In this particular case, one
iprange rule might be slightly faster than two CIDR rules, but the difference is so small it will likely be unnoticeable. Unless you're routing multiple gigabits per second, it's not worth trying to optimize here, and if you are, you should probably buy a purpose-built router anyway.
I recommend you use CIDR comparisons anyway, as this will be faster if you ever add disjoint ranges (and you probably will sooner or later). And it's cleaner and easier to understand.
What's going on here?
Let's say you are comparing an IP address 192.0.2.87 to a network and prefix of 192.0.2.0/24. First, the prefix is used as the netmask, which is literally the 32-bit value with the bits on the network side set to 1 and on the host side set to 0. So /24 would have been written 255.255.255.0, though internally it, and the IP address and network, are stored as raw 32-bit values. (I'm ignoring endianness here as it's not relevant to understanding how this works.)

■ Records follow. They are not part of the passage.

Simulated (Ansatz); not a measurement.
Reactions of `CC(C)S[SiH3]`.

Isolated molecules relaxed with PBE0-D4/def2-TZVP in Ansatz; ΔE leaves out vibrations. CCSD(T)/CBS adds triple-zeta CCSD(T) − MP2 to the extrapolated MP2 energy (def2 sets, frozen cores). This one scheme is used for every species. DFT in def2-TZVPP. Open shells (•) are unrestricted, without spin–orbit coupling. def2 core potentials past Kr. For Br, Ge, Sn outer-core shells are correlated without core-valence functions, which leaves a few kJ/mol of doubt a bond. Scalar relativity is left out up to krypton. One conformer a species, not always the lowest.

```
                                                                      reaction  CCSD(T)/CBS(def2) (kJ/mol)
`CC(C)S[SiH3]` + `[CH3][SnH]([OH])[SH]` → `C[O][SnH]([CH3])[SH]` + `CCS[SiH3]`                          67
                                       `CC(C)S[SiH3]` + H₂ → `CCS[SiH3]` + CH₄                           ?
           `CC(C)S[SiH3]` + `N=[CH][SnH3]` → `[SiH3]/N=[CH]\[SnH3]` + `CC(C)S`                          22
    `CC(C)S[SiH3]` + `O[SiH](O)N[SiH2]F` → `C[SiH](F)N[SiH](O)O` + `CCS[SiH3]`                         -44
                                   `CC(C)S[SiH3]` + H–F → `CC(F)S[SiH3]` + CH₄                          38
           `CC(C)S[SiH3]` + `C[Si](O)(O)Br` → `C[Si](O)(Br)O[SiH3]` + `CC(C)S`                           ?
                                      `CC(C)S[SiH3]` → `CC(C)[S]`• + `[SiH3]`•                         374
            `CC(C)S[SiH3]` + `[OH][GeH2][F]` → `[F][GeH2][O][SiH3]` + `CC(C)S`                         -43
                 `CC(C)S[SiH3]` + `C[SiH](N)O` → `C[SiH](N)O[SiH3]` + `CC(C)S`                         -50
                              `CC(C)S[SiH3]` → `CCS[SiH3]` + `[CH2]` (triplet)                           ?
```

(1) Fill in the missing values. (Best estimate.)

What happens is that the IP address will be bitwise ANDed with the netmask, and the result compared to the network. If they are the same, then the IP address is within the network/prefix.
In the IP range, you need two comparisons. In this case, the IP address is first compared to the starting IP address. If it is greater or equal, we continue on and compare it to the ending IP address. If it is less or equal, we have a match.
The difference in processor time between these comparisons is negligible, especially since there's a lot of overhead for each rule before you even get to the relevant machine language instructions which do the comparison (register loads, etc).